Honestly, it’s nearly impossible to find that rush of pure shit every week. But it’s also sorely necessary — engaging overly terrible garbage is a way of zoning out after a week of listening to good things. It’s like meditation, if meditation involved sitting at the computer in your underwear, wondering how something this supremely terrilbe could possibly exist.

I was still searching, on the prowl for something bad enough to dedicate hours of my life to it. There it was, right in front of me — the new Chavril collaboration “Let Me Go,” which was leaked the week before, got it’s very own video.

Let’s be real — this song is pretty bad, but it could be a hell of a lot worse. When it first came out, I listened to Nickelback’s “Here and Now” for hours, trying to understand the appeal. All I got was acclimatized to loud butt-metal and the line “You and me / Sitting in a tree / F-U-C-K-I-N-G.”

Regardless, I still get flashbacks to my day with the ‘Back, and “Let Me Go” offers nothing close to the grossness of Chad’s day job. Sure, there’s a gross, Evanescence-esque chorus, and we get to watch Chad morph into an old man and fondle his new wife, but Avril is simply too palatable to make this the grand catastrophe it needs to be. It’s merely bad, putting on par with so much else out there.
Knowing they’d have something horrible to offer, I sauntered over to Tooth and Nail Records’ website. Having always been the Christian equivalent of Epitaph Records, they’ve gone through the same identity crisis, too, and are now peddling awful, over-produced shit to try and make some CD sails from less discriminating swoop-hairs.
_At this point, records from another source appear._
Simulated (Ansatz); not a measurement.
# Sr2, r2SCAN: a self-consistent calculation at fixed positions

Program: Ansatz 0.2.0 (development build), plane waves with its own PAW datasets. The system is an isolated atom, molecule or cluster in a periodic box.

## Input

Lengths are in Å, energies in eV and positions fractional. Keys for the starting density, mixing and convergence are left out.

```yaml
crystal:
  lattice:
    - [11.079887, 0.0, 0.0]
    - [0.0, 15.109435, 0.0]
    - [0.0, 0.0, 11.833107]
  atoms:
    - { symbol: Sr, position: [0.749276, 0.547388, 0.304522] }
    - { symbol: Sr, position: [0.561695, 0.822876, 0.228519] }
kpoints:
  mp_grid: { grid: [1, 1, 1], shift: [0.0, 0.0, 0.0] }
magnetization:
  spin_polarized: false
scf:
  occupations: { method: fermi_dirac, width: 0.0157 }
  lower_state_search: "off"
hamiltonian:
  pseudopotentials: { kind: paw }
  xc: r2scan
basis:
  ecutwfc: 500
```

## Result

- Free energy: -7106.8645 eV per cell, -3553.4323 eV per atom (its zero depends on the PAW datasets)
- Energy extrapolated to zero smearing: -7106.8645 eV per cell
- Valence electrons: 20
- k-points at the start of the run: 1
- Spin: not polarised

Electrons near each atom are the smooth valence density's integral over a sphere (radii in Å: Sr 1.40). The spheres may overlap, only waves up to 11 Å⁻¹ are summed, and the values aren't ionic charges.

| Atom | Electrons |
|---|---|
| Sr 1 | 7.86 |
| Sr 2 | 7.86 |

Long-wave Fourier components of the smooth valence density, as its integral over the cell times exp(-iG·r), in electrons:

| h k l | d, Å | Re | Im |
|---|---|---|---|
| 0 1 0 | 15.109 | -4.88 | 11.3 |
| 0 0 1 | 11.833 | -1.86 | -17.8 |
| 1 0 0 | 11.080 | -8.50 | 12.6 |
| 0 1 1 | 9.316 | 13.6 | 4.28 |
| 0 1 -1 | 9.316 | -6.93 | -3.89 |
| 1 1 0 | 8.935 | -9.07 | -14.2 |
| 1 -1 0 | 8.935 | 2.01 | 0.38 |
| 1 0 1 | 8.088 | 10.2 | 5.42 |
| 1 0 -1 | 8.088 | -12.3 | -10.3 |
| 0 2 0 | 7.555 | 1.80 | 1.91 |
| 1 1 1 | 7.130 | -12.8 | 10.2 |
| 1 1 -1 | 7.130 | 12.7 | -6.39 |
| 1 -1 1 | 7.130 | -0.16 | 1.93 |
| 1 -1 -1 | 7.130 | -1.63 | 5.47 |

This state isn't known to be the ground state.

Their latest offering is the self-titled LP from a band called Icon For Hire (though Shitty Paramore is a much more accurate band name). They look like this, and their new track “Cynics & Critics” is the kind of God-awful Christian appropriation that these kinds of bands have become known for—here a sassy, slick intro, there some grotie guitar chuggs. Throw in some horrendous lyrics and dubstep synths, and there’s no denying “Cynics & Critics” is one of the week’s worst. Unfortunately, it’s also no different from the sea of culture destroyers on the Warped Tour warpath.

Instead, to truly understand how embarrassing “punk” can be, one has to look past the present, directly to the genre’s very inception. Yes, I’m talking about the birth of American punk at CBGB, a long-dead venue that, long before it was fodder for some painfully vanilla Bono anecdotes, hosted some early performances from some important bands.

Let’s be real—even when it was still around, CBGB forfeited much of its integrity by hosting terrible modern rock shows. It’s logo became the pre-Affliction t-shirt brand for juiced-out, spray-tanned chongos to wear across their rippling chests. Still, the place has magically maintained some sort of imagined credibility, at least enough for some movie execs to make a horrendous biopic about it.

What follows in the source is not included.